Economic Growth Worries Bring Down Durable Goods

With inflation worries, continued problems from the housing slump and economic uncertainties, orders for durable goods drop to lowest level in four months.

WASHINGTON - After increasing for the past three months, new orders for manufactured durable goods slipped 2.8 percent in May to $213 billion, according to the advance report by the U.S. Census Bureau.

(For more information, click here.)

Shipments, which had also risen the past three months, edged up 0.4 percent to $214.4 billion.

Unfilled orders rose 0.8 percent to $725.3 billion, its highest level since the series began in 1992.

Inventories, which have been up 15 consecutive months, increased 0.2 percent to $313.2 billion, also at its highest level since the series began.

Nondefense new orders for capital goods dropped 8.3 percent to $71.8 billion.

Defense new orders for capital goods rose 6.7 percent to $8.2 billion.

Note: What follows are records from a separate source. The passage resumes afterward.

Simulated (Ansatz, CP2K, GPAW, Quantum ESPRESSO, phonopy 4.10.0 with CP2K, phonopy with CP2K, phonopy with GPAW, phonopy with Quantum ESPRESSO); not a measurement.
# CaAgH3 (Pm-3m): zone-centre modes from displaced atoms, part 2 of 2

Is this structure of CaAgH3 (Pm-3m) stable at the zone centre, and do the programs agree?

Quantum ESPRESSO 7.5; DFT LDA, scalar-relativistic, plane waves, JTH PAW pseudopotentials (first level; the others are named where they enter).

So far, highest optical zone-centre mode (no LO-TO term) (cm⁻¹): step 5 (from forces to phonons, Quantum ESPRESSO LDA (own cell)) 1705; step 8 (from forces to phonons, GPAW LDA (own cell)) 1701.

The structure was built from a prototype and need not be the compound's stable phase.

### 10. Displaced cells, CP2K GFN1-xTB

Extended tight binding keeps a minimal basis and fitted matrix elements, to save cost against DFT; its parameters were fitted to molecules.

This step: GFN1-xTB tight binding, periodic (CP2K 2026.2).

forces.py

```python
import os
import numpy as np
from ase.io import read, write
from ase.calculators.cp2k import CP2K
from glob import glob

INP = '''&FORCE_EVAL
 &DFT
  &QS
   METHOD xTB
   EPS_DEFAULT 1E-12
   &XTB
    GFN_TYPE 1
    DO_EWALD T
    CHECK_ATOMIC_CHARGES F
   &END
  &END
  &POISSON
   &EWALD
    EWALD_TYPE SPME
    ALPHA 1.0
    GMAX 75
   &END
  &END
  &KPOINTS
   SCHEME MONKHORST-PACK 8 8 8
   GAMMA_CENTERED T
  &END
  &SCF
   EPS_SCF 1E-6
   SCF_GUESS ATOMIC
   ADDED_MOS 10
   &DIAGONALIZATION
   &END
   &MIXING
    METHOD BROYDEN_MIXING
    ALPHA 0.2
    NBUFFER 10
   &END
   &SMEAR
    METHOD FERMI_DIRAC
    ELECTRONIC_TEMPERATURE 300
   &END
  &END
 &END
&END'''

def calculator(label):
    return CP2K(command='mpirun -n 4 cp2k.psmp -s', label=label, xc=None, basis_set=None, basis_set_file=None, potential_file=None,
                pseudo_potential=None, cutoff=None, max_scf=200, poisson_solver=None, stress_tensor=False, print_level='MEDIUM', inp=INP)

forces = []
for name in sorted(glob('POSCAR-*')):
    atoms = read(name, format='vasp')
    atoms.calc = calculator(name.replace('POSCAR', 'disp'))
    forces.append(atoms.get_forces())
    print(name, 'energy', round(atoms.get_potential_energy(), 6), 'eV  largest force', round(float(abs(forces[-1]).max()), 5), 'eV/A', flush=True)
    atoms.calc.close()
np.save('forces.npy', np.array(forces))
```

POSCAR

“While a modest decrease was to be expected in business equipment spending after two consecutive monthly increases in March and April, the May durable goods report indicates that business decision makers remain uncertain about the short-term prospects for U.S. economic growth,” said Cliff Waldman, Economist for the Manufacturers Alliance/MAPI.  “This uncertainty appears to be especially pronounced in the manufacturing sector given the pullback in demand for key capital and material inputs such as primary and fabricated metals as well as machinery.  A number of domestic headwinds are preventing a full recovery in capital investment.  Market interest rates are rising, the Federal Reserve remains concerned about inflation, profit margins appear to be narrowing, and the housing slump appears to be deeper and longer lived than recently expected. 

“Strong global demand should generate enough strength in export markets to allow for modest economic and manufacturing growth,” he added.  “But, particularly in the factory sector, growth for the balance of 2007 and early 2008 will be more sluggish and uncertain than in past years.”